Apart from the typical Type Ⅱ water spectral characteristics, at the sampling points of part of the relatively deep areas in Colorful Lake (Figure 3a), Mirror Lake (Figure 3b) and Rhinoceros Lake (Figure 3c), the reflective wavelength of the normalized water-leaving radiance is mainly at the blue and green light wavelength (420–570 nm). When the wavelength gets longer than 600 nm, the water-leaving radiance value starts to drop dramatically. Reflection and scattering of visible light by the water of the karst lakes is highly selective for the wavelengths. While at the plateau freshwater lakes of Xiarucuo Lake and Cuoqiong Lake, the spectral reflection curves only present the general characteristics of the inland lakes and there is a noticeable difference between the spectral reflection characteristics at various sampling points. With little algae in the lakes, there are no salient reflection peaks and valleys.

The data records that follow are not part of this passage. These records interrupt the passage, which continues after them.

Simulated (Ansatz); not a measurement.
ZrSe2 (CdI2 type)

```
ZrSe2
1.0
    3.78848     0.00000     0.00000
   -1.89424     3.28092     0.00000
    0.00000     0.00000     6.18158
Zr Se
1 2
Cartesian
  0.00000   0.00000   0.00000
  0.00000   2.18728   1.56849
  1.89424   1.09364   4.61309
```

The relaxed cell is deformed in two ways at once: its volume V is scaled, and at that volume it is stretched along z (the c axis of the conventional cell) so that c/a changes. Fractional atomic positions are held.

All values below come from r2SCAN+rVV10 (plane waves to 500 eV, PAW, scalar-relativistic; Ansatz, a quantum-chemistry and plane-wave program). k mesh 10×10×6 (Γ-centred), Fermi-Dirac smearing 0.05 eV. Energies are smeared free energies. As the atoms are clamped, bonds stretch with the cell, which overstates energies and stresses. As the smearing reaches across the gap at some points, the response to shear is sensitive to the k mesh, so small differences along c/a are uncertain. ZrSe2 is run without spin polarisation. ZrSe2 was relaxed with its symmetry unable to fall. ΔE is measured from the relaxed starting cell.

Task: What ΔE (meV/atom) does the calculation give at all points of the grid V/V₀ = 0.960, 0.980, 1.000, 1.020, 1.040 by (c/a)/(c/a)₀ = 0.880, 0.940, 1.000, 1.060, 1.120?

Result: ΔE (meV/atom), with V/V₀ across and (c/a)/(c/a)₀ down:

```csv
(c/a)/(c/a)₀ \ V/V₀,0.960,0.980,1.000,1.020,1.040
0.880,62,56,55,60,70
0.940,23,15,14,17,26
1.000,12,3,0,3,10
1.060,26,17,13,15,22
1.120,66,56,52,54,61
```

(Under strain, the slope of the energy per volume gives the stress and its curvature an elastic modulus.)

3.2. Color Characteristics of the Jiuzhaigou Karst Lakes

We collected the incident irradiance E_d(R), E_d(G) and E_d(B) at the red, green and blue wavelengths measured at the sampling points and normalized the water-leaving radiance L_WN(R), L_WN(G) and L_WN(B), after which the relative proportion of red, green and blue light in the water incident light as well as the reflected light were calculated. From Figure 4, it can be told that the average proportions of red, green and blue light in the incident radiance of the Jiuzhaigou karst lakes are 30.2%, 36.6% and 33.2% respectively, while those of the plateau freshwater lakes are 29.5%, 35.3% and 35.2% respectively. Short-wavelengths in the incident light entering both types of lakes account for comparatively high proportions. On the plateaus, the air is thin and the sky is clear. The proportion of the short-wavelengths received in the lakes during summer rises significantly.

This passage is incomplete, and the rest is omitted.